Decomposition of the Total Electromagnetic Momentum in a Linear Dielectric into Field and Matter Components

TL;DR

This paper resolves the Abraham--Minkowski controversy by deriving a microscopic model of a linear dielectric, showing that both energy and momentum are purely electromagnetic without matter contributions.

Contribution

It provides a microscopic derivation of the electromagnetic momentum decomposition in a linear dielectric, clarifying the nature of energy and momentum.

Findings

Energy and momentum are entirely electromagnetic in a simple linear dielectric.

The dielectric can be modeled as driven harmonic oscillators producing polarization.

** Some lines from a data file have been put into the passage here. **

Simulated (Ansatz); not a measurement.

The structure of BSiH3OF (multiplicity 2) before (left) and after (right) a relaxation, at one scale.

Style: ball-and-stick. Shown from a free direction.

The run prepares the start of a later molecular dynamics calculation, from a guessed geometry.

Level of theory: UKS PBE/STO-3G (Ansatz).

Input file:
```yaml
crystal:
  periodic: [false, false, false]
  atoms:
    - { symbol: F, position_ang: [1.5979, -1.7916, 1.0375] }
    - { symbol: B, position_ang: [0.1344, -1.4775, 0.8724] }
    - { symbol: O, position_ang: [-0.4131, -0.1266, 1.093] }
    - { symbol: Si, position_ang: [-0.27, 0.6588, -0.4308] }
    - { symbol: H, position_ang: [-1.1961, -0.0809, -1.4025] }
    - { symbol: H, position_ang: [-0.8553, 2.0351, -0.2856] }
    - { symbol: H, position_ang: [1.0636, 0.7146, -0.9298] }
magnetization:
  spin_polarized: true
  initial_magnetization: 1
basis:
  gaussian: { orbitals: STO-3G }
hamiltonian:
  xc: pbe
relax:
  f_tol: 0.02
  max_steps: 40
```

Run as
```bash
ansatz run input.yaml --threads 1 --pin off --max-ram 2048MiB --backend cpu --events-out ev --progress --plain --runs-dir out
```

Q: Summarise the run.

The macroscopic fields travel as a combined electromagnetic pulse.

Abstract

The long-standing resolution of the Abraham--Minkowski electromagnetic momentum controversy is predicated on a decomposition of the total momentum of a closed continuum electrodynamic system into separate field and matter components. Using a microscopic model of a simple linear dielectric, we derive Lagrangian equations of motion for the electric dipoles and show that the dielectric can be treated as a collection of stationary simple harmonic oscillators that are driven by the electric field and produce a polarization field in response. The macroscopic energy and momentum are defined in terms of the electric, magnetic, and polarization fields that travel through the dielectric together as a pulse of electromagnetic radiation. We conclude that both the macroscopic energy and the macroscopic momentum are entirely electromagnetic in nature for a simple linear dielectric in the absence of significant reflections.